De La Fuente Offers New Yorkers Commonsense Solutions

De La Fuente Offers New Yorkers Commonsense Solutions
Mayoral hopeful Rocky De La Fuente at the headquarters of the Epoch Media Group in New York on July 6, 2017. (Petr Svab/The Epoch Times)
Stephen Gregory
7/12/2017
Updated:
7/12/2017

NEW YORK—Rocky De La Fuente, 62, said his path to running for mayor of New York City began with the theft of his Mickey Mouse watch on the streets of Mexico City.

That watch was 7-year-old Rocky’s prized possession, a $1.99 keepsake bought for him by his parents on a trip to Disneyworld. One day, four 15- or 16-year-old boys surrounded him. One of them put a knife against his back, and those boys walked away with his watch.

De La Fuente was left thinking, “How can someone steal my Mickey Mouse watch?” And he said that was when he began to figure things out. In an interview in the Manhattan offices of The Epoch Times, he looked back and saw himself learning important life lessons in that moment: the importance of common sense, street smarts, and looking at things logically.

He said he began applying those lessons when, at 9 years old, he was given as a Christmas gift a Mattel Creepy Crawler Oven. He excitedly plugged it in and made a wiggly plastic cockroach and a spider, and then began scaring his family with them.

He packed his new creations to scare the kids at school. When he opened his satchel on the school bus, De La Fuente’s first business was born. A freshly made cockroach sold for 5 pesos (40 cents at the time). Everyone on the bus ordered one.

In 1965, at age 11, De La Fuente bought a book of Christmas cards. He showed them to his mother and a circle of her friends, and took orders. After that was successful, he began recruiting his schoolmates to sell cards to their mothers and their mothers’ friends. Eventually, 180 kids were working on commission for him. He cleared $4,000 a month for the months of September and October.

At age 20, De La Fuente owned his first car dealership. He soon began purchasing other car dealerships, eventually owning 28 of them.

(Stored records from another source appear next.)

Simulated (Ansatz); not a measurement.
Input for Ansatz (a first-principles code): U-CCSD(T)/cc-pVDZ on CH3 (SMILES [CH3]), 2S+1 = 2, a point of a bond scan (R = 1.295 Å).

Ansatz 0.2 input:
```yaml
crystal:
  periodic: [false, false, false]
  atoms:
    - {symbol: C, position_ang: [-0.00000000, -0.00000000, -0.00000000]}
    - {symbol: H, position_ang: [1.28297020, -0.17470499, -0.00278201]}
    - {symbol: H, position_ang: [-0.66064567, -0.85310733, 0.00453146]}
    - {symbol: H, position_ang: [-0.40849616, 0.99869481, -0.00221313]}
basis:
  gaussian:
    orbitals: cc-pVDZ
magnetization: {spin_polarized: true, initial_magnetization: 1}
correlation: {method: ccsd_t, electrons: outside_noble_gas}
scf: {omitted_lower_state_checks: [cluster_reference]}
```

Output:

When he was ready to look for other opportunities, he sold 27 of the dealerships. He established currency exchanges and banks, and began investing in and developing real estate.

Now, De La Fuente wants to apply the lessons that brought him business success to setting himself up in residence in Gracie Mansion.

A Double Heritage

De La Fuente’s run for mayor has much to do with where he comes from.

Born in San Diego to Mexican parents and raised in Mexico City, De La Fuente is proud of being an American and proud of his Hispanic heritage.

“America has been very, very good to me,” De La Fuente said. “I have enjoyed the American dream.” Public service is a way of paying back, of showing gratitude to his second home.

Mayoral hopeful Rocky De La Fuente at the headquarters of the Epoch Media Group in New York on July 6, 2017. (Petr Svab/The Epoch Times)
Mayoral hopeful Rocky De La Fuente at the headquarters of the Epoch Media Group in New York on July 6, 2017. (Petr Svab/The Epoch Times)

Public service is also a way to help extend that American dream to the immigrants with whom De La Fuente strongly identifies, by raising their sense of the possibilities open to them in America.

“We need to show all the minorities—the Chinese, the Koreans, the Puerto Ricans, the Dominicans—we need to show them that we minorities know how to lead.”

“Yes, we can be trusted,” De La Fuente said. “Yes, we can do it. Maybe not as good, maybe better than most.”

“We need to let our young people know they can be the best in whatever field they choose.”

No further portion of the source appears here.